This alone should be the government’s office: if in its principality or territory anyone among the Jews, Christians, or Anabaptists resorts to force or crime, as for example if one party forcibly invades the synagogue or church of the other in order to establish its worship there, to attack the doctrines or disturb the ceremonies of the other, the government should not suffer this but administer penalties and restore peace.

Similarly, if a sect has dismissed a preacher or minister who nevertheless attempts to occupy and exercise his office* in the place from which he has been dismissed, or if a preacher attempts to preach where he does not have an appointment, then the government should, on the complaint of the injured group, step in and restore peace in such a way that every faith or sect, in such cases or in others that might arise, may have peace and quiet in its worship, doctrine, and ceremonies, as otherwise in secular affairs, just as hitherto peace was everywhere maintained for the Jews in their synagogues.

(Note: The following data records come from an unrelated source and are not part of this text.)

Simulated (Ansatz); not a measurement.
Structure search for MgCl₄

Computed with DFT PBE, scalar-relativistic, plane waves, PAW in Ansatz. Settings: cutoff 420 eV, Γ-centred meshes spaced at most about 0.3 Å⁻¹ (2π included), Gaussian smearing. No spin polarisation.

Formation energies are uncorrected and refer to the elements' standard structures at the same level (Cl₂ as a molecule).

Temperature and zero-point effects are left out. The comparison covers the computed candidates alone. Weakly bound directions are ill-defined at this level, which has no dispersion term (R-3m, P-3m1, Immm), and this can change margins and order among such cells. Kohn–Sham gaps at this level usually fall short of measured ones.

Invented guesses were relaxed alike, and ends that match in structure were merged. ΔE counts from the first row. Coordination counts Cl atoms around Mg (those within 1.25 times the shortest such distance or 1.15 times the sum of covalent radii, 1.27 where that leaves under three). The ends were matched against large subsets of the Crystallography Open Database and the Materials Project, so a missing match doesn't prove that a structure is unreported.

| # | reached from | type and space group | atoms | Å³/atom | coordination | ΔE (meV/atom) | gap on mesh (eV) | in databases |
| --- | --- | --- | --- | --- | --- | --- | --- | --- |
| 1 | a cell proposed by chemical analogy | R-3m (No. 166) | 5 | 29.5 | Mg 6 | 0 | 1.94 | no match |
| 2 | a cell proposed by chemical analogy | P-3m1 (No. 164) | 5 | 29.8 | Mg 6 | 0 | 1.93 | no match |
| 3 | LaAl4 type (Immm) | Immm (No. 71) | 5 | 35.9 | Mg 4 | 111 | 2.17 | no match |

At the same time, the government should not prevent a preacher dismissed from one faith from being received into another, as for example from the Christian faith into the popish or Anabaptist faith. Nor should it prevent any of its subjects from going from one kind of worship to another in order to observe and learn, provided only that they not mock the doctrine and worship in any church or synagogue or cause any tumult or disorder, as hitherto Christians have visited Jewish synagogues.

Thus you have, along with the previous memorandum,** my full and complete opinion, unless Osiander’s memorandum,*** or one by you or someone else, has something new to say to me.



* It is entirely possible that the correct translation of this passage should be “a preacher...who nevertheless attempts to exercise his office and collect his pay....” It depends on whether one reads “soldt einnemen” as “sollte einnehmen” (should occupy) or “Sold einnehmen” (collect pay).
** i.e., the memorandum here translated.
*** cf. the first sentence of this letter, where the name of the author of one of the Nürnberg counter-memoranda was deliberately excised. The inclusion of Osiander’s name here was undoubtedly an oversight on Spengler’s part.



Source of original German text: Johannes Brenz, Frühschriften, edited by Martin Brecht, Gerhard Schäfer, and Frieda Wolf. Volume 2. J.C.B. Mohr (Paul Siebeck): Tübingen, 1974, pp. 517-28.

Source of English translation: Whether Secular Government Has the Right to Wield the Sword in Matters of Faith. A Controversy in Nürnberg over Freedom of Worship and the Authority in Spiritual Matters, translated by James M. Estes. Toronto: Center for Reformation and Renaissance Studies, 1994, pp. 41-54.